Kernel Panic, TimeMachine to the Rescue!

A couple weeks ago I sat down at my computer after dinner to do a little bit of work and was greeted with a very, very sluggish machine. This isn’t normal with my Macbook so I tried shutting down a few applications and pull up Activity Monitor to see what was chewing up the cycles. This seemed to be too much for the machine and it completely locked up, what next? Well, the only thing I could do, hold down the power button until it shut off and try turning it back on (did you try turning it off and on again?).

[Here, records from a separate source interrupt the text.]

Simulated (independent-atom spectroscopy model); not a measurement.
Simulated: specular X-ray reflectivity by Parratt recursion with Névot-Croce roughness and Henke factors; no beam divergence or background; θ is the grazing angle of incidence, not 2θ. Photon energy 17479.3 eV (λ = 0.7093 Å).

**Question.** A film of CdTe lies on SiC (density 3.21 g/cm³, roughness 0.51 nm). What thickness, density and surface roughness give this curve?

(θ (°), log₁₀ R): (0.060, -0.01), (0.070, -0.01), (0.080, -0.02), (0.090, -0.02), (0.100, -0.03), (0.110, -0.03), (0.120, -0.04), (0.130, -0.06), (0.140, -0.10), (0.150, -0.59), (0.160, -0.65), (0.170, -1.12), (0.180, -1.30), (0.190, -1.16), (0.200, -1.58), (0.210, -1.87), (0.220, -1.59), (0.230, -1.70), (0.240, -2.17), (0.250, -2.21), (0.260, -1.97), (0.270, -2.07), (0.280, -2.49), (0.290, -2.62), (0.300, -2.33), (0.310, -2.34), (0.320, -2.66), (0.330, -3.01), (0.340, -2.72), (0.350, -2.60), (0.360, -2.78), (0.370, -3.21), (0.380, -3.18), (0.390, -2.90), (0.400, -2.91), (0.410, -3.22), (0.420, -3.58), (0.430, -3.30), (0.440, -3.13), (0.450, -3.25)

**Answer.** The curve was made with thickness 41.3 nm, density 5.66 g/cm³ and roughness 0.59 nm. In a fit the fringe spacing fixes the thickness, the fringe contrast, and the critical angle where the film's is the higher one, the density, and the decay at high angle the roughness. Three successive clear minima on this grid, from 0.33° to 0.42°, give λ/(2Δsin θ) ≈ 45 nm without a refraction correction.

At this point I wasn’t too worried, and sat waiting for OS X to load. Waiting. And Waiting. And Waiting. It just sat there spinning away. This is quite the dilemma. I hopped onto my iPhone and Goggled to see if there was a way to start up to a command prompt. I found this link which had a bunch of information, including holding command-s to boot to single user mode.

Off and On again, this time booting to single user mode and the command prompt. The same link mentioned running ‘/sbin/fsck’ (file system check) to fix any problems with the file system. I ran it. A billion errors, half a billion couldn’t be fixed. Great… Well, it says you may need to run it multiple times to fix everything, so I run it again. And again. And again. Shit.

Maybe I should try reseting the PRAM like this link says. Off and On again. Kernel Panic. Off and On. Kernel Panic. Shit. (Kernel Panic is the OS X equivalent to a Windows Blue Screen. They are rare so it is likely you have never seen one, but you can check it out here)

Well, now I’m screwed. At least I have Apple Care, into the Mac shop it goes.

“Did you try turning it Off and On again?”, she asks.
“Yep. I tried running the file system check, I tried reseting the PRAM and I turned it Off and On a dozen times,” I told her.
“Well, I’ll just try reseting the PRAM,” she said. “Oh, ya, Kernel Panic. That’s not good. We’ll take a look and let you know what we can do.”

Later that day, the Mac Store calls. “You need a new hard drive, we’ll be sending your old one to Apple and probably get a new one in 3-5 business days.”
“You don’t have them in stock?” I asked.
“No, we don’t stock the brand Apple uses and to keep it covered by the warranty we have to use one of theirs,” the girl from The Mac Store says.

Four days later and I’m bringing my Macbook home with it’s fresh new hard drive. I pop in my Snow Leopard disk and watch some TV while OS X reinstalls. Once it finishes I’m asked if I want to import user settings or restore from a Time Machine backup. Hell Yes, I’ll restore from the Time Machine backups I started doing ONE WEEK EARLIER! A couple hours later and I could barely remember that my hard drive had failed and I had a new one in my machine. All my Applications were restored. All my settings. Heck, even my desktop wallpaper came back.

The only thing that I had to reinstall was parallels, and that’s because I ignored the folder where the Windows VM was saved (it seems like it wouldn’t have worked from a restore anyways). The moral of the story is spend $60 on a 500 gig hard drive and USE Time Machine. I’ve ignored a number of places on my machine to keep the backup a little smaller and taking less time, you can do the same (with my setup it is PROVEN that you can still restore and get everything back):

~/.Trash
/.Trashes
/Library/Audio
~/Library/Caches
/Library/Caches
~/Downloads
~/Movies
~/Documents/Parallels
~/Music/iTunes/iTunes Music/Podcasts

Currently I have 20 days of backups and 300 gigs remaining on the drive. Do it.

I have to note that my little dialog with the girl at the Mac shop was a little contrived. They were actually really helpful and did a great job bringing my Macbook (and me) back to life.